Roman Soldiers, “Warmer” b/w “Yuppie Fires”
Yet another incestuous collaboration pairing Blank Dogs’ Mike Sniper with Gary War—and by that, one should know the results, no? Imagine if you will the Blank Dogs’ sub-fi being sideswiped by War’s scattershot freak-flag. At first it was off-putting, wavering from the speakers and trying hard to disorient. The second or third time something clicked. This was exactly as advertised, but increasingly became stranger, as if they were on a mission to erect their own Ariel Pink memorial on the East Coast. In their quest, they certainly succeed, deleting Pink’s paisley, puke-beach frame and replacing it with coils and metallic innards. I’m sure, at least on “Yuppie Fires,” they’re giving thanks to some intentionally obscure cold-wave band, but it is worth digging for if it in this murky soak of paranoid psychedelia.

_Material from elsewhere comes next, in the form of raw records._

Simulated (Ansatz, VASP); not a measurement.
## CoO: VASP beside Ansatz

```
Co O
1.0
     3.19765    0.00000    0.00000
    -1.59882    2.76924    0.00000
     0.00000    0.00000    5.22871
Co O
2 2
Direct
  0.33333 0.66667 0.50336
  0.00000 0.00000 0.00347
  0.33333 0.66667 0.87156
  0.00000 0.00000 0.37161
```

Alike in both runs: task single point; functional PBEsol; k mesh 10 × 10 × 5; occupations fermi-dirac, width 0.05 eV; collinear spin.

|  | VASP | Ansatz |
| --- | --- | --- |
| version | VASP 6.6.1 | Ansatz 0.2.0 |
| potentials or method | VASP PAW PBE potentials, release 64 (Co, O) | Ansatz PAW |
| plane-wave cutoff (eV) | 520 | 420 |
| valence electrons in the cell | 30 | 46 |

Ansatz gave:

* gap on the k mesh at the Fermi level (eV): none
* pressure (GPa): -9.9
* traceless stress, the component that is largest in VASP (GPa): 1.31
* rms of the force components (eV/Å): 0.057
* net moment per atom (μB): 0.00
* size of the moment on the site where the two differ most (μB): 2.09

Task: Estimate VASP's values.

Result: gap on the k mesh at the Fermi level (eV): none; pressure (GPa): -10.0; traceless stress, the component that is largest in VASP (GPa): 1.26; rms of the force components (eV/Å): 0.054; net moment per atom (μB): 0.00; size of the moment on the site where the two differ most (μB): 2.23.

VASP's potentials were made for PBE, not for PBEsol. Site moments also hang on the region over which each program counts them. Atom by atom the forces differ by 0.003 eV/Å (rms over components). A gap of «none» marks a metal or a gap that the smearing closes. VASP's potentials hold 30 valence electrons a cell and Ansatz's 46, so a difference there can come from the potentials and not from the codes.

Blank Dogs, “Slow Room” b/w “Anywhere”
Perhaps this was the record, eternally cursed, that caused the clog ’n’ wait the label put consumers through. “Slow Room” was formally known as “In Here,” a fabled relic from the West Coast, which may or may not exist. I swear I saw a copy whilst drunk one night, but can’t be for sure. Regardless, it was hard to see the importance as the glut of Blank Dogs material readily available easily negates a singular 7-inch that might just be some toss-off, handshake deal. The giant leap forward found on the Under and Under LP might just be predicated by “Slow Room,” which in itself makes this song a vital link in the timeline we’ll someday look back over. This is Sniper reaching for the stars with eyes wide open. It could possibly even be more pop than anything he’s done this side of the Mayfair Set, sintered with hyper-melodic guitars and iced in sugared synth sparkles. The guy’s been meddling with OMD’s Dazzle Ships and/or some early Human League records late at night, slightly buzzed, remembering to level the recordings with his usual pall, but admitting he’s got soft spots. “Anywhere” is even cheekier than the A-side, with goblin voices underneath and an odd cadence leading it. Nice to see his progressing heading towards some light; I was beginning to call the hotline for him.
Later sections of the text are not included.